He did not want to be a lawyer, a common profession for fellow Amherst graduates. Nor did Ferraro wish to follow in the footsteps of his father. But new territory was old news for the Amherst valedictorian. After all, he was the first person in his family to get a liberal arts degree. Thus, Ferraro filled out four graduate school applications—two for English programs and two for American Studies—hoping to unravel the mysterious notion of a “graduate student.”

“In February of my senior year, a couple people sent me a letter,” Ferraro recounts.

Shifting to a mock-administrative tone, he paraphrases each letter:

“We have a place for you in American Studies at X, Y or Z and... we have our standard fellowship package available.” Ferraro’s voice adopts a staccato syncopation as he remembers the surprise that the prospect of a free liberal arts education brought to a family more accustomed to the natural sciences.

Basically, it came down to one conclusion for Ferraro, who had stressed for months over his post-college uncertainties. “It meant, of course, to me that somebody loved me.”

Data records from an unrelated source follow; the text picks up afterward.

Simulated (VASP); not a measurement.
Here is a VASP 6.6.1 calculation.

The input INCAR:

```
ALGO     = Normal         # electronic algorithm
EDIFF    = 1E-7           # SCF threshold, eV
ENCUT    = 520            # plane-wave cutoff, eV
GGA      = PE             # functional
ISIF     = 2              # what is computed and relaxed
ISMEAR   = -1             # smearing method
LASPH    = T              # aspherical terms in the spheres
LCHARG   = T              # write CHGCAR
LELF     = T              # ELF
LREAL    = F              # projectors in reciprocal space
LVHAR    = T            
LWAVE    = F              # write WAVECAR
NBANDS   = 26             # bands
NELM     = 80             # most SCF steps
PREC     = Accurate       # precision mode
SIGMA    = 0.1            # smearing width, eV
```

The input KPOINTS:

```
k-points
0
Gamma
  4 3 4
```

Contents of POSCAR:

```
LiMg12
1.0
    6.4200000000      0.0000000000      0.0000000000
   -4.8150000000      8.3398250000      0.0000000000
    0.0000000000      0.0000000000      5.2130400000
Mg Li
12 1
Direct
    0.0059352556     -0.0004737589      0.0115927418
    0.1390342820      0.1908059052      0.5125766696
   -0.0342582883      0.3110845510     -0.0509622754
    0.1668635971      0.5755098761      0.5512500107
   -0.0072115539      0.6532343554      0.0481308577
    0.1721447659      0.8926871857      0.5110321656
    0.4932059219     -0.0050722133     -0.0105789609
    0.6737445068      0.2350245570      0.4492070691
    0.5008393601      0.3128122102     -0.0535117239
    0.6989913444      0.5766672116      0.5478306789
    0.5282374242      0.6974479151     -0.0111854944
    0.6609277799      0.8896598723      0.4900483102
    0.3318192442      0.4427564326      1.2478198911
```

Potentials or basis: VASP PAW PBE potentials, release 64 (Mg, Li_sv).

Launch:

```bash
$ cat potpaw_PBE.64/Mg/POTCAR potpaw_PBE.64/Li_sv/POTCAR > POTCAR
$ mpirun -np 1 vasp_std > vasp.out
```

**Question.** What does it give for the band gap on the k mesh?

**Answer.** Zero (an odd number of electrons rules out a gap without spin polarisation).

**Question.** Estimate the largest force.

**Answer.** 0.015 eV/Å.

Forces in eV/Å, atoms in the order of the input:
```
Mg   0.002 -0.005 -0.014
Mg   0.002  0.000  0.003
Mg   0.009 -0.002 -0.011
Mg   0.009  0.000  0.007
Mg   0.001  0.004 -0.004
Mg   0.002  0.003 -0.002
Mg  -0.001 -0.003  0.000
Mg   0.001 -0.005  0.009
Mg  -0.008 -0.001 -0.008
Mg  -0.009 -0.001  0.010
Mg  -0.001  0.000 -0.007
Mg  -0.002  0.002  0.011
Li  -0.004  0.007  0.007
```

The self-proclaimed “biggest nerd you ever met” had never seen a graduate student during his time at his small liberal arts college. What did one look like? How did one study? What did one study? The answers to these questions came on a visit to New Haven, where Ferraro would eventually focus his doctoral work on 19th century American literature under the mentorship of then Professor of English Richard Brodhead. The current president of Duke along with fellow Yalies Charles Fiedelson and Bryan Wolf, were the “best Romanticists in the business,” according to Ferraro.  Thus, Ferraro decided to study with them in his academic effort to reunite literature and society back. Ferraro’s and Brodhead’s careers in academia would again intersect when Brodhead became the ninth president of Duke in July 2004.

Twenty-five years after Ferraro first discovered the beat of graduate school, his pursuit of a purpose has landed the Italian-American scholar in a small office lined with bookshelves full of American classics.

American Studies is an apt categorization of the vast academic landscape Ferraro has encountered since his days at Amherst, though his career has taken him beyond the nation’s borders. With a “special expertise in the novel and in the interplay of religion, ethnicity and the media arts,” according to his Curriculum Vitae, Ferraro assisted on a teaching fellowship at University of Geneva, Switzerland while finishing his final two years of Yale’s PhD program.

In 1988, with a PhD in hand, Ferraro moved south to Duke’s English department as an assistant professor for seven years.  He has since risen to the associate level with tenure and has made a strong impact around many seminar tables. When Kirkland took his early 20th century literature class two years ago, there were juniors and seniors who were in awe that she snagged a spot at the table given Ferraro’s popularity, the then-sophomore recounts.

Now, sitting at his wooden desk, which is covered in applications from this year’s graduate student hopefuls, Ferraro can see his own diploma framed on the opposite wall, declaring his PhD in American Studies from Yale. The professor tells of his academic past with hands waving to the melody of a silent song.  

Maybe this song is from Marvin Gay, whose image graces one office wall on a poster advertising a long-ago concert with Ray Charles. Or, it could be something from Louis Armstrong, who shares the wall with Gay and Charles. Perhaps it follows the slow spoken melody of Don Corleone, the face on the opposite wall.

Ferraro says that “The Godfather” served as one of his first links to the world of literature.

It was early 1969 when Ferraro’s father brought home a hardcover copy of “The Godfather” by Mario Puzo—a surprising purchase.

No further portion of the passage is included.